How can return on investment (ROI) calculations be manipulated?

Modified on Tue, 17 Jul 2018 at 09:47 AM

Return on equity (ROE) is a ratio that provides investors with insight into how efficiently a company (or more specifically, its management team) is handling the money that shareholders have contributed to it. In other words, it measures the profitability of a corporation in relation to stockholders’ equity. The higher the ROE, the more efficient a company's management is at generating income and growth from its equity financing. 

Below are examples of how to calculate ROE.

Calculating ROE

The most basic formula to calculate ROE consists of inserting net income for a company as the numerator, which is the bottom-line profit (before common-stock dividends are paid) reported on a firm’s income statement. Free cash flow (FCF) is another form of profitability and can be used instead of net income.
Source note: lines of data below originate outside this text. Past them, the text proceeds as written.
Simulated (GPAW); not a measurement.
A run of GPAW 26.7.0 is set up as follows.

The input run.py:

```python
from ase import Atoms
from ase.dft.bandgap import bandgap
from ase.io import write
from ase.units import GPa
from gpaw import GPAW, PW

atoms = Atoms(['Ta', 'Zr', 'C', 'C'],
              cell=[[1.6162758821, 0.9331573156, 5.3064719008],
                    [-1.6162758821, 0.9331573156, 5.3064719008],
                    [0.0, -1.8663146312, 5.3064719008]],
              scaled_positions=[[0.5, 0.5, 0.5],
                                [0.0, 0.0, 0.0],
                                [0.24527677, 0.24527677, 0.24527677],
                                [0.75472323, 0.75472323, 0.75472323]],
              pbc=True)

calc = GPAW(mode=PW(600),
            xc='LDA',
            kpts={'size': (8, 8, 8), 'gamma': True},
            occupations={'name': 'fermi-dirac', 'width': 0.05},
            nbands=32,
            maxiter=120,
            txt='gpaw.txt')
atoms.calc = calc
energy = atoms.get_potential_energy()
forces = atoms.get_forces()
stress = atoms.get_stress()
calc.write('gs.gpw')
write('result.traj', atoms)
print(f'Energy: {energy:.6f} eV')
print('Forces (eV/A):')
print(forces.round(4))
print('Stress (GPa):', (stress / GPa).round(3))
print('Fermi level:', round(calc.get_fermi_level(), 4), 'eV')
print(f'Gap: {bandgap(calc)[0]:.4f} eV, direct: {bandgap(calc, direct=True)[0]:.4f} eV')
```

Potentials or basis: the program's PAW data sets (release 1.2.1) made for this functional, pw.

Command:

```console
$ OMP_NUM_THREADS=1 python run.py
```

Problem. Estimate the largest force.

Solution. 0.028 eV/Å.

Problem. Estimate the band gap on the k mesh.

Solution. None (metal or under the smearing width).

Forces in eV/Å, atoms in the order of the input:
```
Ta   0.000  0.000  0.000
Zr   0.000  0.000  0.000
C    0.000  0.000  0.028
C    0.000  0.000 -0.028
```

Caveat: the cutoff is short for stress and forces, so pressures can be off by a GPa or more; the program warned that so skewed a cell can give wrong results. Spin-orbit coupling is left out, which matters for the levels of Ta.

The denominator for ROE is equity, or more specifically shareholders’ equity. Shareholders’ equity is assets minus liabilities on a firm’s balance sheet and is the accounting value that is left for shareholders should a company settle its liabilities with its reported assets.

As a result, ROE = net income ÷ shareholders’ equity

(Note: ROE is not to be confused with return on total assets (ROTA). While it is also a profitability metric, ROTA – as the name indicates – is calculated by taking a company's earnings before interest and taxes (EBIT) and dividing it by the company's total assets.)